Help needed with CmdStanR parallel chains

Hi all, I hope you can help me with how parallel chains works in CmdStanR. I’m getting what I feel are counterintuitive results but it’s because I don’t understand what is happening.

I’m running a very basic Bayesian linear model of

y_i \sim N(\beta_0 + \beta_1 z_i, \sigma^2)

where Z is an indicator variable. I am using simulated data and the default uniform priors for the parameters.
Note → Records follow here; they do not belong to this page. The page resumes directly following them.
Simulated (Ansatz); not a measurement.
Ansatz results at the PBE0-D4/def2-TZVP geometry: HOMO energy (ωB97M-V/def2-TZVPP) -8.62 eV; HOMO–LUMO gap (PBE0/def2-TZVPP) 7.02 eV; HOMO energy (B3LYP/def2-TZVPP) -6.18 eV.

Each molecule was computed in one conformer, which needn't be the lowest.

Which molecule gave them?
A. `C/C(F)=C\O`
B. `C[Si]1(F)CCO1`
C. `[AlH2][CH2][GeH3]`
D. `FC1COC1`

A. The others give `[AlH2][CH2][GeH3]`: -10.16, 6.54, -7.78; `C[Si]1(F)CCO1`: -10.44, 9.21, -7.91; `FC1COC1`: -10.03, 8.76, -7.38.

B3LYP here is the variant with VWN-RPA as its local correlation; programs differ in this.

My Stan code is as follows


data {
  
  // Number of participants in the analysis
  int<lower=0> int_N;
  
  // Treatment arm dummy indicator
  vector<lower=0, upper=1>[int_N] vec_z;
  
  // Outcome vector
  vector[int_N] vec_y;
  
}


parameters {
  
  real b0;
  real b1;
  real<lower=0> sigma;
  
}

model {
  
  vec_y ~ normal(b0 + b1* vec_z, sigma);
  
}

My simulation code is as follows


test.stanmodel <- cmdstanr::cmdstan_model("testmcmcmodel.stan")

rm(temp.stanmodel.mcmc)
set.seed(1234)

starttime <- Sys.time()

# Pass the data over to Stan
temp.N <- 120
temp.z <- c(rep(0,temp.N/2), rep(1, temp.N/2))
temp.y <- rnorm(temp.N, 0, 1)

temp.stanmodel.data <- list(
  int_N = temp.N,
  vec_z = temp.z,
  vec_y = temp.y
)

temp.stanmodel.mcmc <- test.stanmodel$sample(data = temp.stanmodel.data, 
                                                       chains = 5, 
                                                       parallel_chains = 1, 
                                                       iter_warmup = 500, 
                                                       iter_sampling = 1e3,
                                                       show_messages = F)

endtime <- Sys.time()
runtime <- endtime - starttime
runtime

Queries

My main concern with my post is with runtime.

  1. So when I run this code with parallel_chains = 1, I get a runtime of 59.6 seconds. Then when I changed it to parallel_chains = 5 and re-ran the code with the same seed, I get a runtime of 58.5 seconds. This is counterintuitive to me because I thought parallelisation would give me a runtime that’s magnitudes shorter but this is clearly wrong. What is going on here with the parallel_chains argument?
  2. On a separate note, I don’t understand the relationship between the number of chains, iter_sampling, and runtime. Suppose I want a total of 5000 samples from the joint posterior. I compared chains=5, iter\_sampling=1000 versus chains=2, iter\_sampling=2500. For some reason, running fewer chains at a higher iter_sampling gives a faster runtime regardless of whether parallel_chains is set to the number of chains or to 1.
  3. What can I do to reduce my runtime?

Thanks for reading my post.

Edit: 58.5 seconds, not minutes

The details of your hardware matter here. My guess is that either you are encountering memory pressure when running multiple chains in parallel that grinds everything to a halt, or that some of the chains are being forced onto much slower cores.

When parallel_chains is set to 1, fewer chains with more sampling iterations will give a faster runtime by paying the cost of warmup cost fewer times.